RAND describes a preliminary investigation of select issues associated with Department of Defense (DoD) operations under a continuing resolution (CR). The authors develop an empirical basis for exploring the extent to which a CR is associated with adverse effects on acquisition programs by comparing projected and actual award dates and unit costs and exploring results of procurements about which DoD staff expressed specific CR-related concern.
Operating Under a Continuing Resolution
A Limited Assessment of Effects on Defense Procurement Contract Awards
- What are widely cited adverse consequences of a CR on DoD operations?
- How can consequences of operating under a CR be analyzed empirically?
- Is operating under a continuing resolution associated with delays or increased costs for DoD weapon procurement?
As described in this report, the authors explored that operating under continuing resolutions (CRs) at the beginning of a fiscal year (FY), which has become the norm for the past several years, has led to delays and increased costs in U.S. Department of Defense (DoD) weapon procurement. Purportedly, operating under a CR causes these effects by constraining initiation of activities not previously approved and funded. The authors used data drawn from successive President's budget submissions to compare projected and realized award dates and unit costs for 151 procurement awards that DoD made for FYs 2013 through 2015, which had the two longest CRs in recent history. They also compared outcomes of procurement awards originally projected for FY 1999, which had only three weeks under CRs, with those for FYs 2013 through 2015. A qualitative analysis comparing anticipated and actual results of procurement awards about which DoD staff had expressed specific concern in light of CRs yielded mixed results but did not provide strong evidence that CRs are causing delays or cost increases. However, the limited approach also did not provide definitive evidence for a lack of their occurrence. The results of this analysis should therefore not be interpreted as finding that concerns about operating under a CR are misplaced. Rather, to facilitate appropriate policy responses, the analysis should be considered a first, limited step toward developing an empirical basis for assessing the consequences of operating under a CR.

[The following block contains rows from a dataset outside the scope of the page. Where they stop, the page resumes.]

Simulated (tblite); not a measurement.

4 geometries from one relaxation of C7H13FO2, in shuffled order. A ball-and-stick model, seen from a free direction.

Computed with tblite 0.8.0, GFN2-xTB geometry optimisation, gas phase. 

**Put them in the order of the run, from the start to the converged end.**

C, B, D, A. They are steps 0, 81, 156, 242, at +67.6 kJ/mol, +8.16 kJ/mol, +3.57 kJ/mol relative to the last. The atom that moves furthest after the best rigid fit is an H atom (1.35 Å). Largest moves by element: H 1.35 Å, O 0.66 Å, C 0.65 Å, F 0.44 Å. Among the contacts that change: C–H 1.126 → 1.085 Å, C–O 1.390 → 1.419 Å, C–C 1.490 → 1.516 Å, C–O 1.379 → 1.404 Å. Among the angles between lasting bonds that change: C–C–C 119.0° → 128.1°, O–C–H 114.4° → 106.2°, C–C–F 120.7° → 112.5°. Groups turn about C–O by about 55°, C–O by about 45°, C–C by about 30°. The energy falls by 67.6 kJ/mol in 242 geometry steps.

Operating under a CR for a substantial period at the beginning of a fiscal year is widely cited as introducing a wide range of management challenges, but few attempts have been made to subject assertions to empirical analysis
- The authors developed an empirical approach for assessing one widely cited consequence: delays and cost increases for weapon system procurement.
Preliminary analysis does not provide strong evidence that continuing resolutions are associated with delay or increased costs in DoD weapon procurement
- Overall, the results of the analysis do not provide strong evidence that CRs are associated with delays in weapon procurement awards or increased costs. This includes selected specific instances the analysts examined in which DoD explicitly expressed concerns that these effects would result.
This analysis should not be interpreted as a finding that concerns over operating under a CR are misplaced; more analysis is necessary
- The empirical approach focused only on delays and cost increases for weapon system procurement, only one of numerous widely cited effects of operating under a CR.
- The analysis should be considered a first, limited step in analyzing the consequences of operating under a CR; additional analysis will support a clearer articulation of challenges and potential policy responses to mitigate them.
- More quantitative data would make future empirical analyses more accurate and revealing.
- More analysis using these data can help determine the validity of concerns about CRs and lay the foundation for more-effective policy actions to mitigate risks.